This isn’t academic, but I’ve seen others’ postings similar to mine and I need to get this one out of my system.
I’m a drummer in a metal band—not only do I play a male-dominated instrument, but I play a male-dominated genre. And I’m blonde. Triple whammy. I’ve been playing for about 13 years and I’ll float my own boat by saying that I’m a good drummer, so I’ve experienced my fair share of prejudice (“Need help carrying that equipment?” “Here, let me take that for you.” “You’re really sweet to help your boyfriend.” “Which band member are you dating?”)
A few years ago I was with a friend (let’s say more like a good acquaintance) at mutual friend’s gig and we were talking about drumming. This good acquaintance had been playing bass for many years but he had just started learning to play the drums and felt like he was progressing quickly. He’d critiqued my playing before, but I’d actually benefited from that particular feedback. However, this time, he said to me “You need to hit harder. Use your whole arms, not your wrists.” Now, let me explain something. Any professional drummer will tell you that “it’s all in the wrists.” Hitting hard does not make you a better player, even in metal; you need to value technique, feel and accuracy, and good drumming comes from the wrists.

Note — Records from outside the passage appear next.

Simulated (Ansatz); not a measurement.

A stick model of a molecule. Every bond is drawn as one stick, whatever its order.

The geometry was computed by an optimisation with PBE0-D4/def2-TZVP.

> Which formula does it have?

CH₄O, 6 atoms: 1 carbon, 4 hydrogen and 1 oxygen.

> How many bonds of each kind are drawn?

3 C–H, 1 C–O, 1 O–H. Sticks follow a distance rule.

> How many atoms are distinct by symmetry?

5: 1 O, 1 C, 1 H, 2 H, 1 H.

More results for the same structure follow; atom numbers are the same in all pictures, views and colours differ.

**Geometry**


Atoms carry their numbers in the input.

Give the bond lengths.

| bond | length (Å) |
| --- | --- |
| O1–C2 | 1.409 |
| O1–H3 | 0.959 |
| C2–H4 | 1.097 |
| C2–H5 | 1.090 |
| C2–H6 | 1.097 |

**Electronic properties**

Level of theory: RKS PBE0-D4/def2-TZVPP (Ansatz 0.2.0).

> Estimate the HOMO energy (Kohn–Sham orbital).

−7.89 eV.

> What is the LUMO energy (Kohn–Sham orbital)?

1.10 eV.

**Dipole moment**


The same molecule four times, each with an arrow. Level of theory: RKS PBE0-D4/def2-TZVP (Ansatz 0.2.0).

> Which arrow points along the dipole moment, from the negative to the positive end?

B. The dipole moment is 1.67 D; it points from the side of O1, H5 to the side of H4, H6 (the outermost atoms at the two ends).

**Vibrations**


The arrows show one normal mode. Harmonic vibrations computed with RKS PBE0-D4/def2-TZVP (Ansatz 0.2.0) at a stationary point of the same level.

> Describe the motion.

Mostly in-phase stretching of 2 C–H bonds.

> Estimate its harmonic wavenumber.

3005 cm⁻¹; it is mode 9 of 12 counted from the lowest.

I told him gently. “No, it’s actually about using your wrists and getting a good snapback, like you’re drawing the sound out of the instrument. You can play more quickly and more accurately.” To which he replied: “No, it’s all in the arms, you see, I’ve started learning drums, and you just need to hit harder and get more power by bringing your arms all the way up.” This became a back-and-forth argument, where I assured him that if he would “ask any other drummer, period, if you should be playing from the wrists or the arms, and they will all tell you the same thing.”
He refused to believe me. Needless to say, it’s left me with a bad taste in my mouth and even though he now works in the same building as me I don’t want to see much of him anymore.